The “Low-Hire, Low-Fire” Trap

The job market in early 2026 is in a phase that experts call a “low-hire, low-fire” environment. This means that companies are not firing people in huge numbers, but they are also very slow to hire new workers. When companies do not hire, there is less competition for talent. Without competition, bosses do not feel the need to offer higher salaries to keep their teams.

Michael Feroli, the Chief U.S. Economist at J.P. Morgan, recently noted that businesses are hesitant to make big changes to their payrolls because they are unsure about the future. This uncertainty makes them play it safe. Instead of giving big raises, many companies are asking their current staff to take on more work. Lori Wisper, a leader at the consulting firm WTW, explained that effective leaders are now trying to “do more with less.” This strategy helps a company’s bottom line, but it often leaves employees feeling overworked and underpaid.

Why Inflation Still Hurts

Inflation is finally starting to slow down, with many experts predicting it will stay around 3 percent this year. On paper, this sounds like good news. However, the problem is that prices for things like food and housing are already much higher than they were a few years ago. Even if a worker gets a 3 percent raise, that extra money usually just covers the increased cost of basics. It does not feel like a “raise” because the person’s lifestyle does not improve.

There is also a delay in how salaries catch up to rising prices. In the past, wages often grew faster than inflation. But during the high-inflation years of 2021 and 2022, pay fell behind. Most workers are still trying to recover that lost ground. John M. Bremen from WTW pointed out that salary increases are usually less volatile than inflation, but they also take longer to change direction. This means that even when the economy gets better, it can take years for workers to see that reflected in their bank accounts.

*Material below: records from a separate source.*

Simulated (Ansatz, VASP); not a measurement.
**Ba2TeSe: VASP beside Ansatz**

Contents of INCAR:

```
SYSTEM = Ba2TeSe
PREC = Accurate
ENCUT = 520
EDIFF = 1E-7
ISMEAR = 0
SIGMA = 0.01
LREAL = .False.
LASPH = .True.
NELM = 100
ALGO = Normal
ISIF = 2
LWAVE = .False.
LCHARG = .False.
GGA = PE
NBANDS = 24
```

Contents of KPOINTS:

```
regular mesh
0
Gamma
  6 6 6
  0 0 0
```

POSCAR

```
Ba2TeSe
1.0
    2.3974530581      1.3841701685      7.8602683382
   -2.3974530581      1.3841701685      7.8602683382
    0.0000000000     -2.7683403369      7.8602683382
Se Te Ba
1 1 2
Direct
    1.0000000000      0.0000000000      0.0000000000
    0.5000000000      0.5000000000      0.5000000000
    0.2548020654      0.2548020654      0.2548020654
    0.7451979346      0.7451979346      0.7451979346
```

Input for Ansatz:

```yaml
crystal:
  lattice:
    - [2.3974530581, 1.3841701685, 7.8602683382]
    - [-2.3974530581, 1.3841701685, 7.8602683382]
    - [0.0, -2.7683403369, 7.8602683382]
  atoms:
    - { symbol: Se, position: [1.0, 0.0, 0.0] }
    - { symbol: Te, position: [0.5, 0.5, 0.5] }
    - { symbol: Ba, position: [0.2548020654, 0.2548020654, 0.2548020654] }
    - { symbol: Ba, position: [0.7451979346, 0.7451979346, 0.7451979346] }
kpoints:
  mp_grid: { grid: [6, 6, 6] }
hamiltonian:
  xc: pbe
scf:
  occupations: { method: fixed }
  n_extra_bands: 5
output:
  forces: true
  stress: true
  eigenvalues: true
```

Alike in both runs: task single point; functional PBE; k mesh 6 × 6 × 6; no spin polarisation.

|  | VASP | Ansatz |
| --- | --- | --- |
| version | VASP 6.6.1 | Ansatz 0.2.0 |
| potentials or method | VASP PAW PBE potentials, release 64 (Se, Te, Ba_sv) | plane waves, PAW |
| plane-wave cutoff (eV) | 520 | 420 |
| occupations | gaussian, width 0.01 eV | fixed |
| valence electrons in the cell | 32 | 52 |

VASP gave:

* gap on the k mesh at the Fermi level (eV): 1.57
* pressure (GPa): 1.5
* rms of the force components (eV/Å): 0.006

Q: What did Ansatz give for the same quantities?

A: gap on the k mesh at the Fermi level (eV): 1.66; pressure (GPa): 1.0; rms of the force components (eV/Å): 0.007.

The AI Divide: Winners and Losers

Artificial intelligence is another major force shaping pay in 2026. However, it is not affecting everyone in the same way. A report from the Federal Reserve Bank of Dallas found that AI is actually helping experienced workers earn more. These “senior” employees use AI to finish their tasks faster, which makes them more valuable to their companies.

On the other hand, the situation is much tougher for young people and new graduates. Tyler Atkinson, an economist at the Dallas Fed, argued that the job market is getting very difficult for new workers because AI can now do many entry-level tasks. Since companies can use software to handle basic coding, writing, or data entry, they do not need to hire as many junior staff. This keeps starting salaries low and makes it harder for young people to find their first professional role.

A Split Job Market

The job market is no longer moving in one direction. Instead, it is split into two parts. In sectors like healthcare and construction, there are still many job openings and wages are growing. This is because these jobs require physical presence and human touch, which machines cannot easily replace.

In contrast, industries like technology, manufacturing, and retail are seeing a slowdown. Lisa K. Simon, a chief economist at Revelio Labs, mentioned that while healthcare is adding jobs, sectors like manufacturing and transportation are shedding them. When certain industries struggle, they often freeze pay for everyone to save money. Because so many people are looking for work in these “cooling” sectors, employers have the upper hand. They know that if an employee leaves, there are many others waiting to take the job, often for the same or lower pay.

While the current situation feels frustrating, there is some hope for the second half of 2026. Some economists believe that as interest rates stay stable and businesses get used to new trade policies, they will start to invest and hire again. For now, the focus for most workers is on “job hugging,” which is a term for staying in a current role to avoid the risks of a tough market.

Understanding these shifts can help people make better career choices. Learning how to use AI or moving toward industries with high demand, like healthcare, are two ways to fight back against flat wages. The “salary stagnation crisis” is not just about one thing, but a mix of technology, policy, and business caution.